The recent floating of a $1 billion six year bond to finance recurrent expenditure signals that Government does not have a clear and well thought out debt management strategy, or even a broader strategy to engage in a healthy mix of financing options, economist Valmiki Arjoon told the T&T Guardian yesterday.
He is also concerned that the country has not been told how the new debt will be used. While in a broad sense the country has been told the bond receipts will be used for recurrent expenditure there is no clarification on what it will be used for or the anticipated financial returns.
Arjoon said the big question Minister of Finance Colm Imbert must answer is how the expected debt burden will stimulate industrial growth and economic transformation.
The bond issue was more than three times oversubscribed, which Arjoon said indicates that investors are "yearning for avenues that offer higher and more competitive returns." However, he believes that "excess liquidity averaging at $4 billion in the financial system also accounted for this oversubscription."
"Additional debt is being raised impulsively," he said, adding that this may signal that the economy is under-performing and that Government has serious doubts they will be able to raise the budgeted revenue of $47 billion for this year.

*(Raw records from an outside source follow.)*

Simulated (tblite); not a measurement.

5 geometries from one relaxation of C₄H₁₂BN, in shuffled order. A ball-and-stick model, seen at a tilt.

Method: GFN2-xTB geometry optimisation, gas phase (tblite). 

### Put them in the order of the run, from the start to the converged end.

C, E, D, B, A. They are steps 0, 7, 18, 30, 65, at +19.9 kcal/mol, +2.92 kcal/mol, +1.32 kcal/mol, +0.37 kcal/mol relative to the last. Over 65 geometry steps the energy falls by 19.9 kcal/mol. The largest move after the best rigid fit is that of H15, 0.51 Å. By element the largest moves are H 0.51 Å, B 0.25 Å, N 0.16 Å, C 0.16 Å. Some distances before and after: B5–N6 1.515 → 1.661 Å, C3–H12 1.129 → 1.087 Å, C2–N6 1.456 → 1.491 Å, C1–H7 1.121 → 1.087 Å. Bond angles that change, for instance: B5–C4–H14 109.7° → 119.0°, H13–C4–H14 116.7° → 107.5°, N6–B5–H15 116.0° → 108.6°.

"So they are seizing the opportunity to raise new financing via added debt," he said.
The bond issue started at $500 million and was upsized to $1 billion. Arjoon said it is apparent from the upsize that debt can be raised from the local capital market with little difficulty. But he said such easy money can foster the infamous adverse selection and moral hazard issue, where there is less care with how finances are spent and the riskiness of some project. In the event of losses caused by risky decisions, he warned, Government "may be inclined to believe they can easily attain more money by raising additional debt to cover their losses."
Arjoon speculated that Government might be taking advantage of the over subscription and raising more debt locally.
He said: "It is likely to be more expensive to borrow from the US in the coming year, given the recent hike and the upcoming additional hikes in the US interest rates." For that reason, he said, the state might be "less eager to borrow from the US and could possibly be substituting some planned debt financing from the US market with additional local debt."
The economist said Government needs to be mindful of "increasing the debt burden which will crowd-out future investments and savings, especially if the funds raised aren't put to profitable use" and especially in a situation where the "debt burden is in excess of 60 per cent of GDP, and very little is being done to stimulate GDP growth."
"If poor financial planning such as this continues, especially when monies raised are not used to stimulate productive activities and export diversification, growth will be sluggish and we will find ourselves in chronic financial turmoil," he said.
Arjoon said raising debt in such a spontaneous manner will continue to damage the country's financial reputation and erode investor confidence in the economy, taking T&T steps closer to another downgrade by credit ratings agencies.
Since the economy has declined by 4.5 per cent, Arjoon suggested less conventional financing approaches. He said Government has already signalled that it intends to raise finds through divestments of state assets such its 20 per cent shareholding in First Citizens Bank and the National Gas Company's residual 51 per cent shareholding in T&T NGL Limited.
"It would be more prudent to engage in these methods and similar methods of equity financing, as they successfully raise money without increasing the debt burden," he said.
Arjoon further advised that a small part of the sale be open to foreign investors to earn foreign exchange in the process.